[SOLVED] Apply partitioning and change clustering for replicated data base to BQ with DataFusion

Apply partitioning and change clustering for replicated data base to BQ with DataFusion

I replicate data from MySQL data base to BigQuery using DataFusion.

My original table in MySQL is not partitioned but I want it to be partitioned by a column when it is replicated to BQ.

Additionally BQ assigns a column for clustering by default on its own for PK column when I run replication job in DataFusion.

Questions:

Is it possible at the very beginning of replication job in DataFusion (MySQL -> BQ) to set some tables to become partitioned by specific columns, while the rest of replicated table leave replicating as they are?
And is it possible to change or set cluster columns on start of the replication process to BQ?

Solution

Response from Google Cloud Community:

BigQuery and DataFusion do not directly support partitioning of existing tables that are replicated.
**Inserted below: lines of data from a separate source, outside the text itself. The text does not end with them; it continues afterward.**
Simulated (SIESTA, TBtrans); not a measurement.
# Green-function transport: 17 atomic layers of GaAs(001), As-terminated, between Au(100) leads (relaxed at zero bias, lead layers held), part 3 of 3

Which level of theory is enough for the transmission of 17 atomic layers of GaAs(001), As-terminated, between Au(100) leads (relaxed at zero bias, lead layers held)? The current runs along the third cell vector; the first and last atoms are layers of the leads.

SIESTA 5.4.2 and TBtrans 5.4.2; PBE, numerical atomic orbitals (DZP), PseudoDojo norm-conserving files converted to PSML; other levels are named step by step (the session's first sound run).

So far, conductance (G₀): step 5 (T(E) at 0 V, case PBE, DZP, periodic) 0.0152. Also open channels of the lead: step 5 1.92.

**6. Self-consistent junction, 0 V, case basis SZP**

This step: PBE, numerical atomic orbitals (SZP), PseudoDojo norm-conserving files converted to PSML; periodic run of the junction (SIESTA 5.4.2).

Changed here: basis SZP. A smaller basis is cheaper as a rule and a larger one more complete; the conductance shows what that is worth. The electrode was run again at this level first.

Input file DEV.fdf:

BUT the method: pausing DataFusion replication, creating a new partitioned table, dropping the original table, and then renaming the new table to the original name, resuming DataFusion replication is the recommended approach for partitioning existing replicated tables, and it works.

This approach involves some downtime as the original table is dropped and the new partitioned table is created. To minimize downtime, you can create the new partitioned table with the same schema as the original table and then copy the data from the original table to the new table. Once the data is copied, you can drop the original table and rename the new table to the original name.